When people think of innovation, minds often wander to technology. While that is an important part of the picture, Macgregor believes that in reality the start point is always customer need (or frustration).

One area where it is vitally important that life insurers innovate, for example, is in its responses to the growing recognition and prevalence of mental illness (and many companies are racing to work this out for their clients), and with the issues that longevity and its related illnesses pose to total and permanent disability (TPD) cover.

“More and more of us are living with chronic conditions and mental illness and our product design and their economics need to reflect that,” Macgregor says, showing that “starting with the customer need” when innovating can mean going to the heart of why they are seeking cover in the first place.

This could lead to innovation of the insurance industry itself: “This creates the potential to fundamentally shift our role in life insurance from one of purely protection to one that also focuses on prevention,” she says.

TAL’s Health Sense Plus program, for example, which is currently only available to advised clients but is being considered for rollout to insurance inside super members, rewards consumers who engage in healthy practices by offering discounts on premiums. These include having a healthy body mass index and taking preventative screening tests for health conditions.

TAL isn’t the only insurer in this space, either; AIA has been especially industry-leading in this regard, with its Vitality program that offers incentives for healthy living and exercise and discounts on relevant services and products. Zurich, too, recently entered that space with its LiveWell app, which offers new advised insureds healthy recipes, exercise tracking, and, again, discounts and incentives.

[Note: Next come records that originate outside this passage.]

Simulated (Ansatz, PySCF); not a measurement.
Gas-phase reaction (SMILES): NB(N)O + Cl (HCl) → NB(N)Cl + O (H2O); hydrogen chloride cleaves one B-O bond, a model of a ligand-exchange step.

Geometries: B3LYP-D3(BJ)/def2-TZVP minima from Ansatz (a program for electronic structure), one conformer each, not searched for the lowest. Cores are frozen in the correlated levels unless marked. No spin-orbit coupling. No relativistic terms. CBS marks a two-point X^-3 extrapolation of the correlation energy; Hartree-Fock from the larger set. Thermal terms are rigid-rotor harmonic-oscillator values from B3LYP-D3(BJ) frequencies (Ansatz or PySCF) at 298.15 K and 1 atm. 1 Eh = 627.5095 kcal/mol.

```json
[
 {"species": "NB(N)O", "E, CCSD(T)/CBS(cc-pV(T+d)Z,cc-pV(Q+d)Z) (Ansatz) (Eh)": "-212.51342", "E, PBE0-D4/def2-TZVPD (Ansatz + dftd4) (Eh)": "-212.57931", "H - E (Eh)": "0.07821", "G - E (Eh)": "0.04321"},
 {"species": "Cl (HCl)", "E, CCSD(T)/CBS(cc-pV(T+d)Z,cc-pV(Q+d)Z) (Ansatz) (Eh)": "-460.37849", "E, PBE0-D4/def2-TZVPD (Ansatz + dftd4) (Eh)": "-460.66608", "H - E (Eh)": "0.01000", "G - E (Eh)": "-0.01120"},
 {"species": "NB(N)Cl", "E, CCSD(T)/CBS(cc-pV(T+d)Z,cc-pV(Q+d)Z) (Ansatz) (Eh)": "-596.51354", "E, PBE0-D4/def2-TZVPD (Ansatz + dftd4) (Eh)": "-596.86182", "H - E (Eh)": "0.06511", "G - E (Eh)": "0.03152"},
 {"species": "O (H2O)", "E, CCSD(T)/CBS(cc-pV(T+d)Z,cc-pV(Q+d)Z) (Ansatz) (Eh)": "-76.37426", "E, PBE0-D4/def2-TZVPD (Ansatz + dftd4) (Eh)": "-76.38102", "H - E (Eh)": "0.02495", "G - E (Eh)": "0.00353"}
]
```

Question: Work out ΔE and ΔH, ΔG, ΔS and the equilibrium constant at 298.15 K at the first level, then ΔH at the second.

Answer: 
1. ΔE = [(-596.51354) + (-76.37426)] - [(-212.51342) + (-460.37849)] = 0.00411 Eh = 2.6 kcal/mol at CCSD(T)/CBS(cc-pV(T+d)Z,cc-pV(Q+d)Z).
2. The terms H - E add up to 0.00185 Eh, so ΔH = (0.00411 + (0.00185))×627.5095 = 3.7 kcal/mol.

These initiatives tangibly benefit insurers’ bottom lines – Zurich cites evidence that clients that take more than 5,000 steps per day represent a lower claims risk – but also help insurers ensure they are both satisfying clients and meeting their changing role in society.

And according to Macgregor, this is a crucial reason innovation (beyond simply improved technology offerings) in insurance is needed.

“Taking an industry view there is the issue of sustainability. TAL paid out $1.62bn in claims last calendar year. That’s an important economic and societal purpose and we have a responsibility to keep our products, business and industry in good shape for the long term,” the 2018 Life Executive of the Year says.

“The question for all businesses in Australia today is: is good for our customers, good for us? And vice versa. And if not, find a better business model.”


Of course, tech still has a role to play in creating new services and approaches that help improve member outcomes.

Innovation at TAL, for example, led to the creation of TAL Claims Assist, which allows members to manage and track their claim application in real time via an app. This is important at a customer service level, Macgregor says: “I can track my pizza delivery or my Uber so I expect to be able to track something really important like my claim”.

For insurance inside super clients, too, tech innovation can improve outcomes. Macgregor points to TAL’s CORA digital support service, which helps members of five of its super fund partners during their return to health after a claim.

There’s also smart start-ups and promising companies out there developing their own technology that will help clients. “Regtech, for example, is very promising and, in particular, applications of artificial intelligence to enable 100% quality checking,” Macgregor believes. “That’s good for members.”